Accessibility can be defined as the "ability to access" the functionality, and possible benefit, of some system or entity and is used to describe the degree to which a product such as a device, service, environment is accessible by as many people as possible. The concept of accessible design ensures both "direct access" (i.e. unassisted) and "indirect access" meaning compatibility with a person's assistive technology (for example, computer screen readers). Accessibility is strongly related to universal design which is the process of creating products that are usable by people with the widest possible range of abilities, operating within the widest possible range of situations. This is about making things accessible to all people (whether they have a disability or not).
Accessibility is often used to focus on people with disabilities and their right of access to entities, often through use of assistive technology. Several definitions of accessibility refer directly to access-based individual rights laws and regulations. Products or services designed to meet these regulations are often termed Easy Access or Accessible.
While accessibility is often used to describe facilities or amenities to assist people with disabilities, as in "wheelchair accessible", the term can extend to Braille signage, wheelchair ramps, elevators, audio signals at pedestrian crossings, walkway contours, website design, and so on.
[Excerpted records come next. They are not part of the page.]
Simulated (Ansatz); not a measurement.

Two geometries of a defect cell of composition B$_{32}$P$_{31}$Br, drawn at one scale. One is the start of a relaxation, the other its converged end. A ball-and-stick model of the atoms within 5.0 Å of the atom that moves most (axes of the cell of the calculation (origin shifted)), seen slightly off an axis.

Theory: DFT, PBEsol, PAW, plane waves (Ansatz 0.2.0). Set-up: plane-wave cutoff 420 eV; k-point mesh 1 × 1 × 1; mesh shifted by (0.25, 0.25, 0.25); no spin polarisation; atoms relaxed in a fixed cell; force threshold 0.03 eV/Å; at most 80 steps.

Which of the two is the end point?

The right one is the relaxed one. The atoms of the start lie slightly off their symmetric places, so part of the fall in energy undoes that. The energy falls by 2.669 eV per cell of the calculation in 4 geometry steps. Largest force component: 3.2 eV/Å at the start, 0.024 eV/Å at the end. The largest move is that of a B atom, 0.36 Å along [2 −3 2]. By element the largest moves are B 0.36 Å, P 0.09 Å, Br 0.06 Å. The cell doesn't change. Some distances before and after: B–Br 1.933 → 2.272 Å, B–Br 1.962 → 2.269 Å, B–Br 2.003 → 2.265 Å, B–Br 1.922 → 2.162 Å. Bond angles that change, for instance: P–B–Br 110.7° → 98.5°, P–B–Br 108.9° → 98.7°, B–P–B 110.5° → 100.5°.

Another dimension of accessibility is the ability to access information and services by minimizing the barriers of distance and cost as well as the usability of the interface. In many countries this has led to initiatives, laws and regulations that aim toward providing universal access to the internet and to phone systems at reasonable cost to citizens.
The disability rights movement advocates equal access to social, political, and economic life which includes not only physical access but access to the same tools, services, organizations and facilities which we all pay for.
Disability Management (DM) is a specialized area of human resources, to support efforts by employers to better integrate and retain workers with disabilities. Some workplaces have policies in place to provide "reasonable accommodation" for employees with disabilities, however, many do not. In some jurisdictions, employers may have legal requirements to end discrimination against persons with disabilities.
An Accessibility Plan sets out how each local authority plans to improve access to employment, learning, health care, food shops and other services of local importance, particularly for disadvantaged groups and areas.
Accessibility modifications to conventional urban environments has become common in recent decades. The use of a curb cut, or kassel kerb, to enable wheelchair or walker movement between sidewalk and street level is found in most major cities of wealthy countries. The creation of priority parking spaces and of disabled parking permits has made them a standard feature of urban environments. Features that assist people with visual impairments include braille signs and tactile paving to allow a user with a cane to easily identify stairways, train platforms, and similar areas that could pose a physical danger to anyone who has a visual impairment.
Disability Accessibility Guide for Towns - Americans with Disabilities Act - (2011-03-12)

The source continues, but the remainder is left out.